Disk State Storage
Context
During the life of a loadout, the application needs to track several states of the disk. This data includes roughly the following fields:
- Game Path - The path of a file, relative to a LocationId
- Hash - The xxHash64 of the file
- Size - The size of the file
- Last Modified - The last modified date of the file
The latter two entries are not often used directly but are used as shortcuts for detecting if a file needs to be rehashed, a potentially expensive operation. At any time the application can know that it needs to rehash a file if the size or last modified date has changed. We include the size in this calculation for use as a failsafe in the case that the user has modified the file after resetting their system clock.

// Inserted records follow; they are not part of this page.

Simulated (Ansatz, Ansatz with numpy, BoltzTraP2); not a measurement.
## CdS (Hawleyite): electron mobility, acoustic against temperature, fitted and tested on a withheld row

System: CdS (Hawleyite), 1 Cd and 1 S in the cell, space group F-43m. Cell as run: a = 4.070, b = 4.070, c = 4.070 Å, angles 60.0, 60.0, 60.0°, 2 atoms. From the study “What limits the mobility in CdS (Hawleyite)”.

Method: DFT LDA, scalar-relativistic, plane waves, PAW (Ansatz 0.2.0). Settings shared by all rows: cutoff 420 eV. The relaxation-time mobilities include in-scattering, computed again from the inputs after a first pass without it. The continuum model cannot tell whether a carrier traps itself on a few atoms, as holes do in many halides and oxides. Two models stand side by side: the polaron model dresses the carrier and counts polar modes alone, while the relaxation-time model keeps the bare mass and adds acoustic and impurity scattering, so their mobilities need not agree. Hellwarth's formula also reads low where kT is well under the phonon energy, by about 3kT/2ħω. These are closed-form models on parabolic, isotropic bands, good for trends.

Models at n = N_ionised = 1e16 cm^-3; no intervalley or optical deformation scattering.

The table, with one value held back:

Additionally, when a loadout is applied to the game, at that point we want to track the state of the disk as the "last applied" state, that can be used as part of the 3-way compare sync process. In addition, when we manage a game for the first time, we want to record the state of the disk so that when we create a new loadout we can setup the state of the loadout to match the unmodified state of the game.
Important Discoveries During Design
During the design process for this new disk state a few important discoveries were made:
All the disk states for a given game installation are linear in time
Since only one loadout can be applied at a time, and we try to sync loadouts and game state, we can view the disk state as evolving linearly in time. This means that we can leverage MnemonicDB's linear time model to store pointers to transaction and use those as the markers for the disk state. In other words, we don't need to store the disk state of every application of a loadout, just the TX pointer to the disk state that was synced during the application of the loadout (more about this later)
Disk state is sorted by the path
Since the paths in the disk state are stored in MnemonicDB, and since MnemonicDB sorts all data, when we query disk states we
have an implicit ordering of all the paths. In addition, if we store these paths as (GameId, LocationId, Path)
tuples,
or as (LoadoutId, LocationId, Path)
, we can perform range queries of (GameId, ...)
or (LoadoutId, ...)
to get all the
entities that are relevant to a given game or loadout, sorted by path. This means that we then can perform a 3-way merge
join on the sources of the synchronizer, and remove a lot of the secondary indexing performed in previous implementations.
In addition, if we query an IndexSegment
for a given prefix, a binary search can be used to find specific entires in the
segment, reducing the need to scan the entire segment.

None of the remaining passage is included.